The year is 2027, and the army of the Greater Korean Republic has occupied a crumbling, bankrupt United States after annexing Japan and much of Southeast Asia, led by current North Korean heir apparent Kim Jong-un.

This is the bleak but terrifyingly plausible scenario painted by US game publisher THQ Inc. in its new title Homefront, released in the United States on Tuesday for Microsoft's Xbox 360, Sony's Playstation 3, and PC.

The shoot-em-up casts the player as a member of a ragtag band of insurgents taking on the 20-million strong, nuclear-armed military of an aggressive Korea, reunited by Kim Jong-un after the death of his father, current North Korean leader Kim Jong-il.

The game's content and an associated marketing blitz have touched nerves at a time of heightened tension on the Korean peninsula after a series of attacks on South Korea last year.

The whole scenario is unutterably ridiculous, said Aidan Foster-Carter, an honorary senior research fellow at Britain's Leeds University and a Korea specialist who accused THQ of playing on and fomenting a sense of anxiety.

Japan's Computer Entertainment Rating Organization has ordered the removal of all images of Kim Jong-il and references to North Korea from the game before it can be shipped there, according to THQ spokesman Tyrone Miller.

THQ will not even attempt to sell the game in South Korea, which bans titles that describe anti-national actions or distort historical truths, said Cho Dong-myeon, head of the game review team at the country's Game Rating Board.

THQ NEEDS A BLOCKBUSTER

Market access issues could impact sales at a time when THQ is seen needing a hit title. Its share price has floundered 13 percent since its third-quarter earnings on February 2, when it lowered its profit outlook.

The company's management has tried to convince investors that its upcoming games lineup is its strongest ever and sales of Homefront, the first release in that slate, will be closely watched by Wall Street.

THQ has spared no effort to promote Homefront, with mixed results. A mock news report containing game footage of North Korea's invasion of the United States posted by the company on video-sharing websites such as YouTube on March 11 was decried by some viewers as irresponsible and inflammatory.

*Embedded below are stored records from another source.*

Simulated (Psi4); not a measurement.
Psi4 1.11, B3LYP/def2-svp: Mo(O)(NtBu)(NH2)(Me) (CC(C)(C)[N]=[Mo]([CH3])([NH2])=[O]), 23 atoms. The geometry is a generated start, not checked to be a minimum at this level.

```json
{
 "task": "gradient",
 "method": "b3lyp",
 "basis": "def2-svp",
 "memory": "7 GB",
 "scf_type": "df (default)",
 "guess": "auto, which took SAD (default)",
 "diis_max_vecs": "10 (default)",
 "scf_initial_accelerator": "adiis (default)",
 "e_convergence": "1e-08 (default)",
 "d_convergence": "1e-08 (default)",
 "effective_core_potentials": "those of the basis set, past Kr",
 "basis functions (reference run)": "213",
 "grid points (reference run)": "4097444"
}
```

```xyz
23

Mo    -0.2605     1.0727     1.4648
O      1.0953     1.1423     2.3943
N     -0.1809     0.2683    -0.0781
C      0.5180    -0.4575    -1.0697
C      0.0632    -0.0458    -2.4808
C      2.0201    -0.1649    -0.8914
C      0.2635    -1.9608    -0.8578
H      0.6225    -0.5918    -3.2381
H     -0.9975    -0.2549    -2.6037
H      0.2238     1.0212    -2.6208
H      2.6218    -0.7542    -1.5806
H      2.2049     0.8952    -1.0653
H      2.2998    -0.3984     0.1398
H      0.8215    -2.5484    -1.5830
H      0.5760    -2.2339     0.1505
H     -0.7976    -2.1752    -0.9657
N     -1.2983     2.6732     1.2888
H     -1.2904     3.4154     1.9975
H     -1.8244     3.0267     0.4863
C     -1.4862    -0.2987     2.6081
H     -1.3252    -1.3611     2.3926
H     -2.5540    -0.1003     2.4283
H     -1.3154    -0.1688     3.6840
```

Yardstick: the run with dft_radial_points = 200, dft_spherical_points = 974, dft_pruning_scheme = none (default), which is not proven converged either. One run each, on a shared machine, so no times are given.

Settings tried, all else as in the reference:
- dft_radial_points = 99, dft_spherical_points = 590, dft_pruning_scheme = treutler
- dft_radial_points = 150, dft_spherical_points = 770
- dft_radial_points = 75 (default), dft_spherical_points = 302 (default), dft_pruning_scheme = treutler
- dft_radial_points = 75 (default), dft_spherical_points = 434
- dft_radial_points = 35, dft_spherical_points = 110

That came just after THQ angered environmentalists with a mock demonstration against the North that culminated in the mass release of 10,000 balloons into San Francisco Bay, mimicking rallies held in the South in which activists float balloons with propaganda leaflets across the North-South border.

While THQ has played up the game's authenticity -- the back story was drafted with the help of former CIA field agents -- analysts who examined the fictional timeline of events on which Homefront is based remained unconvinced.

A unified Korea would likely weaken with respect to neighboring countries temporarily, especially because it will exist on the premise of denuclearization, said Baek Seung-joo, an expert on North Korea's military at the Korea Institute for Defense Analyses.

THQ insists Homefront is a work of fiction designed to fulfill growing gamer appetite for serious subject matter.

We truly believe in video games as an art form, and one of the responsibilities of art is to confront difficult, uncomfortable or even frightening situations, Miller said.

We acknowledge the situation in North Korea is sensitive and have taken great care to show the proper respect.